The structure of a post-incident review was described in Chapter 9, but here we’ll look more closely at the output the exercise provides, as well as a procedural guide on how to conduct your own.
This chapter presents a guide to help get you started. A downloadable version is available at http://postincidentreviews.com.
Begin by reflecting on your goals and noting the key metrics of the incident (time to acknowledge, time to recover, severity level, etc.) and the total time of each individual phase (detection, response, remediation).
We are here to LEARN the following:
1.) How do we know sooner? (Detection)
2.) How do we recover sooner? (Response & Remediation)
1.) Time to Acknowledge ____________
2.) Time to Recover ____________
Elapsed Time of the Following Phases:
3.) Severity ____________
4.) Customer Impacted (yes/no) ____________
5.) Incident Commander (optional) ____________
Establish and Document the Timeline
Document the details of the following in chronological order, noting their impact on restoring service:
• Date and time of detection
• Date and time of service restoration
• Incident number (optional)
• Who was alerted first?
• When was the incident acknowledged?
• Who else was brought in to help, and at what time?
• Who was the acting Incident Commander? (optional)
• What tasks were performed, and at what time?
• Which tasks made a positive impact to restoring service?
• Which tasks made a negative impact to restoring service?
• Which tasks made no impact to restoring service?
• Who executed specific tasks?
• What conversations were had?
• What information was shared?
Plot Tasks and Impacts
Identifying the relationships between tasks, automation, and human interactions and their overall impact on restoring service helps to expose the three phases of the incident lifecycle that we are analyzing:
Areas of improvement identified in the detection phase will help us answer the question “How do we know sooner?” Likewise, improvements in the response and remediation phases will help us with “How do we recover sooner?”
Indicate the type and impact of each entry on the timeline by classifying it into one of three types (task, auto, or human interaction), and one of three levels of severity (negative, neutral, or positive).
Plot the tasks, automations, and human interactions along a timeline marking the impact of restoring service (negative, neutral, or positive). By noting and blocking out the phases of detection, response, and remediation, new target conditions can be established (e.g. acknowledge incidents 50% faster)
By plotting the tasks unfolding during the lifecycle of the incident we can visualize and measure the actual work accomplished against the time it took to recover. Because we have identified which tasks made a positive, negative, or neutral impact on the restoration of service, we can visualize the lifecycle from detection to resolution. This exposes interesting observations, particularly around the length of each phase, which tasks actually made a positive impact, and where time was either wasted or used inefficiently. The graph highlights areas we can explore further in our efforts to improve uptime.

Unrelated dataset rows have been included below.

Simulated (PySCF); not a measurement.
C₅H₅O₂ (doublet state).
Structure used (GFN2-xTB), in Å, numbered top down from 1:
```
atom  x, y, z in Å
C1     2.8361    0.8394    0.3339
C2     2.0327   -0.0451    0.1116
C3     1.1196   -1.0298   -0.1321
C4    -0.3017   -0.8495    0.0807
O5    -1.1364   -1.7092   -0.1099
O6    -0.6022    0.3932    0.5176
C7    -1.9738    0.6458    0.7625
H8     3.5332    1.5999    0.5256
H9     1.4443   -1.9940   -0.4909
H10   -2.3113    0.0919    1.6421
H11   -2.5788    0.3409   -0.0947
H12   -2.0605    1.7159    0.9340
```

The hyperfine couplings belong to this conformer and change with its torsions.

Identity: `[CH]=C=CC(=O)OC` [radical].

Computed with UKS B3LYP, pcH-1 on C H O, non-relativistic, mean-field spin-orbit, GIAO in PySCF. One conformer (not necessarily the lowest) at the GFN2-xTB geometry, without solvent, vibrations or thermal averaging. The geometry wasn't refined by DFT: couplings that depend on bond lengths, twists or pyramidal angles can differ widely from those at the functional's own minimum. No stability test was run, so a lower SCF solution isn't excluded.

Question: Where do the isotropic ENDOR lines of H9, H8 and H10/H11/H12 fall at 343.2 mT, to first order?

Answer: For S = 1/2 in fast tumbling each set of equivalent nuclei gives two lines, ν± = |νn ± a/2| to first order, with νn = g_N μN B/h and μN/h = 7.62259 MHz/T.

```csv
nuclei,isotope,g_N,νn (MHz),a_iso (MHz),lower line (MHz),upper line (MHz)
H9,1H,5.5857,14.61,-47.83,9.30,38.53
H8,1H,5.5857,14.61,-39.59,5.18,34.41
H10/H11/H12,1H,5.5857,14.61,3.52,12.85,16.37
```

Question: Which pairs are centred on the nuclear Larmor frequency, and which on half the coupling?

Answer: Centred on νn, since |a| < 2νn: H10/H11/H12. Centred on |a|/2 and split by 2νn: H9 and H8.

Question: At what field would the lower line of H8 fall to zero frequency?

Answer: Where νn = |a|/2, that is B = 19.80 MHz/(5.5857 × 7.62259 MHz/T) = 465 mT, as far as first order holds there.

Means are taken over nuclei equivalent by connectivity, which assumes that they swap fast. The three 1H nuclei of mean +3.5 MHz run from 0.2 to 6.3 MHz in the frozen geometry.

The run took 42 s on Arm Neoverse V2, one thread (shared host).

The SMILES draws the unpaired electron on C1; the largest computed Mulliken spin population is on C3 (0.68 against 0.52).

Throughout the discussion, it’s important to probe deeply into how engineers are making decisions. Genuine inquiry allows engineers to reflect on whether this is the best approach in each specific phase of the incident. Perhaps another engineer has a suggestion of an alternative quicker or safer method. Best of all, everyone in the company learns about it.
In Chapter 6, Gary exposed Cathy to a new tool as a result of discussing the timeline in detail. Those types of discovery may seem small and insignificant, but collectively they contribute to the organization’s tribal knowledge and ensuring the improvement compass is pointed in the right direction.
Engineers will forever debate and defend their toolchain decisions, but exposing alternative approaches to tooling, processes, and people management encourages scrutiny of their role in the organization’s ongoing continuous improvement efforts.
The most important part of the report is contained here. Genuine inquiry within an environment that welcomes transparency and knowledge sharing not only helps us detect and recover from incidents sooner, but builds a broader understanding about the system among a larger group.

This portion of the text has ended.